Elsevier

Neural Networks

Volume 22, Issue 4, May 2009, Pages 415-424
Neural Networks

Self organized mapping of data clusters to neuron groups

https://doi.org/10.1016/j.neunet.2008.09.017Get rights and content

Abstract

T. Kohonen’s self organizing map (SOM) may be considered as a plausible structure for modelling pattern recognition processes in the brain. Neighborhood preservation corresponds closely to what is called somatotopy in the neurosciences, and the context specificity of mappings observed (e. g. in malfunctions of the brain) becomes easily explicable in the framework of the SOM. However, there are two features which impair the aptitude of the classical SOM for neurophysiological models: the adaptation procedure is explicitly time dependent and the procedure consumes the whole set of disposable neurons. Because of the latter property, a SOM cannot learn different tasks, adapting one subset of neurons to a data set X1 and another to a subsequently presented data set X2 .

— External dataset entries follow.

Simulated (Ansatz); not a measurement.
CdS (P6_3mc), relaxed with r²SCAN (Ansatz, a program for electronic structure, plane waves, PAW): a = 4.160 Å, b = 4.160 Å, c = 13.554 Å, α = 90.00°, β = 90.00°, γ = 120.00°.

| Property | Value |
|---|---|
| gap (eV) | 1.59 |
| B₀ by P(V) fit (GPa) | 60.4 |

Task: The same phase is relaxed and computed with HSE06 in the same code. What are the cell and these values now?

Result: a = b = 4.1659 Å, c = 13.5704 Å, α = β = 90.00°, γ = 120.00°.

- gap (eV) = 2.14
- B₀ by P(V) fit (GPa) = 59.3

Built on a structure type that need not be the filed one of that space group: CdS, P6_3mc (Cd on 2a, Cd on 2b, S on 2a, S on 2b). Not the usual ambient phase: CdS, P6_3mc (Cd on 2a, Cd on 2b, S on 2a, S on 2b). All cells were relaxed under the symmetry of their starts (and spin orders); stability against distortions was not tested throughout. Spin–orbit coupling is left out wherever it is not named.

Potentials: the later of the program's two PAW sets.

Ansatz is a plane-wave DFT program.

The present paper describes a modified SOM which avoids the drawbacks mentioned above. Its adaptation procedure is time independent. When the training sequence consists of data from successive data clusters Xk each cluster is mapped to a subset Gk of the neuron set G while the other neurons are left almost unchanged. The behavior of the resulting DCNG-SOM is demonstrated in several experiments.

Introduction

Kohonen’s famous paper on self-organized maps (Kohonen, 1982, Kohonen, 1995) has given rise to an enormous number of publications. The original Kohonen map is inspired from the observation that, in the mammalian brain, the mapping of sensory inputs to the cortex is somatotopic (i.e. that signals from neighboring body areas are mapped to neighboring cortex regions). This concept has proven very successful in practical applications. However, it is based on intuitive considerations, and not on a strict mathematical theory. Therefore, it suffers from certain deficiencies which are discussed in Kohonen (1995).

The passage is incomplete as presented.